Tuesday 6 May 2014

David BOWIE: Tonight





(#301: 6 October 1984, 1 week)

Track listing: Loving The Alien/Don’t Look Now/God Only Knows/Tonight/Neighbourhood Threat/Blue Jean/Tumble And Twirl/I Keep Forgettin’/Dancing With The Big Boys

As the eighties progressed, it gradually became clear that the old games wouldn’t work any more. In particular, the old album-a-year way of doing things was becoming unwieldy and impractical for major acts. By 1983 or thereabouts, the practical thing to do was to tour a hugely successful album, usually worldwide. What was not practical was coming off a tour, spent and exhausted, and being expected to write and record a whole new set of songs immediately thereafter – and then tour those. Along with the other detours on offer, this meant that “sequels” to big hits tended to become rushed, superficial, underwritten and unsatisfactory, leading to a near-immediate but long-term decline in the act’s overall popularity. The reason why True, Colour By Numbers and Into The Gap are here, and Parade, Waking Up With The House On Fire and Here’s To Future Days are not, has everything to do with this.

But Tonight, bafflingly, is here. Listening to its very meagre thirty-five or so minutes, it is difficult to believe that this was the most popular album in Britain, even if only for one week. Its popularity was strictly temporary; it went gold (probably more to do with the number of copies shipped to record shops than with anything else), whereas Let’s Dance went platinum, and the record stayed on the chart for just nineteen weeks, compared with its predecessor’s fifty-six weeks. You may remember that I called Let’s Dance “one of the laziest and most contemptuous records ever released by a major rock performer,” but Tonight makes it sound like Swordfishtrombones.

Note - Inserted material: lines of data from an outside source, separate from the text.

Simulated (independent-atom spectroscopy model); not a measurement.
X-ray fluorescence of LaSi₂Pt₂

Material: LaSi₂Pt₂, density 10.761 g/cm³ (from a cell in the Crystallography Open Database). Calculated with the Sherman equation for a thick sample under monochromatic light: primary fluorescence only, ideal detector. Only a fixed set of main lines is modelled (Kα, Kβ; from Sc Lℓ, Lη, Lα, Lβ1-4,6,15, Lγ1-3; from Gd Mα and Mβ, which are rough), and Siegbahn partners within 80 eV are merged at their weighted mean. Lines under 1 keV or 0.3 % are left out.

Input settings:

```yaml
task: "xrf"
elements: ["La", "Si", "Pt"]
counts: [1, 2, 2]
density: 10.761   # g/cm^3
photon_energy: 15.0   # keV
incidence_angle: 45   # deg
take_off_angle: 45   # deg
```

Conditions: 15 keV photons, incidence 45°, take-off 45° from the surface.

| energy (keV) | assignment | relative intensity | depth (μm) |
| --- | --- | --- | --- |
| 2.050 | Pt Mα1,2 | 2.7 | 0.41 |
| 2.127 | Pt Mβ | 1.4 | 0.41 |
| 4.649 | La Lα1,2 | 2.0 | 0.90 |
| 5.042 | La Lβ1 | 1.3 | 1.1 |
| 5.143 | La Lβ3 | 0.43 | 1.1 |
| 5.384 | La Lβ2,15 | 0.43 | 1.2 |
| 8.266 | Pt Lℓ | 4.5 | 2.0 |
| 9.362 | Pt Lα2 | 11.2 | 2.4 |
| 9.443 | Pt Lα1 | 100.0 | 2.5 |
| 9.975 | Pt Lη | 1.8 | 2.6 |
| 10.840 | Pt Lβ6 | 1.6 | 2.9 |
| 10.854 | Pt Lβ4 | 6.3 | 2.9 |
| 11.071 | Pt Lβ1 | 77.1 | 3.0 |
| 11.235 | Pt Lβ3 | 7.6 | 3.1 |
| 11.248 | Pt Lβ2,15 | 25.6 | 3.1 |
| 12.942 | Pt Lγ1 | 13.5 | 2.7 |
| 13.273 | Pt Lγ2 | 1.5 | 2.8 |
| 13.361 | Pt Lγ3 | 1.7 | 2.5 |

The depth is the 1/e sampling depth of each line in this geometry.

The album is, without a doubt and by some stretch, the worst of the three hundred and one records to which Lena and I have listened so far in this tale. 101 Strings, Star Sound and the soundalike budget hits collections were what they were and no more. Even the three George Mitchell Minstrels records and the Fame soundtracks had their (admittedly very remote) saving graces. I do not know whether Bowie intended Tonight to pretend to be something more significant than it was, but it is clear that the record owes its place here to a few thousand people buying it blindly – as if “Blue Jean,” a song described at the time by music writer Chris Burkham as an “aural hernia” and which Bowie himself described as being conceived as secondary to its video, hadn’t already been a warning. Then they bothered to sit down and listen to it – and it is arguable that Bowie’s career (despite this not being his final TPL entry) never satisfactorily recovered from the resultant trauma.

If only he had gone with his initial instincts and released a stopgap live album (which he intended to call Serious Moonlight). There were demos, few of which were worked upon until they became songs. Instead there were four new songs – two written by Bowie alone, the other two co-written with Iggy Pop – with three older Iggy covers and two other cover versions which beggar belief and raise the question of just how securely Bowie understood pop music. He subsequently attempted to justify the record as a “violent” sequel to Pinups, but (a) that was wishful or revisionist thinking, and (b) Pinups was never that strong a record to begin with. There isn’t really the sense, listening through Tonight, that Bowie is even bothering to listen to himself, let alone commit to making a good or merely listenable record. And in terms of being exhausted, Bowie had been off touring for fully five months before recording the album, which took longer (five weeks) than Let’s Dance (three weeks) had done. But a decade earlier, Elton John had written (with Bernie Taupin) and laid down the basic tracks for Caribou in nine days, wedged in between two huge tours, and while the resultant record was not one of his classics, it still managed to yield “Don’t Let The Sun Go Down On Me.”

There is nothing on Tonight to compare with the latter, especially not “Loving The Alien.” Needled at comments that Nile Rodgers had more or less saved him, Bowie opted to go it alone and retreated to Le Studio in Morin Heights, Quebec. The involvement of Hugh Padgham raises an immediate questioning eyebrow, and it has to be said that, despite Padgham’s disappointment with what Bowie had planned for the record – “Blue Jean” was one of his least favourite of Bowie’s demos – his recurrent appearances in the context of big, bombastic and perhaps complacent albums have to be noted. Hence “Loving The Alien,” with its overlong intro and outro, and its marimbas, sounds like “Wrapped Around Your Finger” (when it doesn’t sound like an unholy mish-mash of “O Superman,” “Ashes To Ashes,” “Angel Fingers” and “China Girl”). Bowie also brought in one Derek Bramble, then most recently the bassist of Heatwave, on the strength of some demos he had produced for Jaki Graham. Bramble played some bass and synthesiser, and did his best to organise the random mess of non-ideas that Bowie was carrying (with Padgham acting as engineer). But it soon became clear that Bramble had no real experience of producing, and he left the sessions fairly early on, leaving it to Padgham to clean everything up.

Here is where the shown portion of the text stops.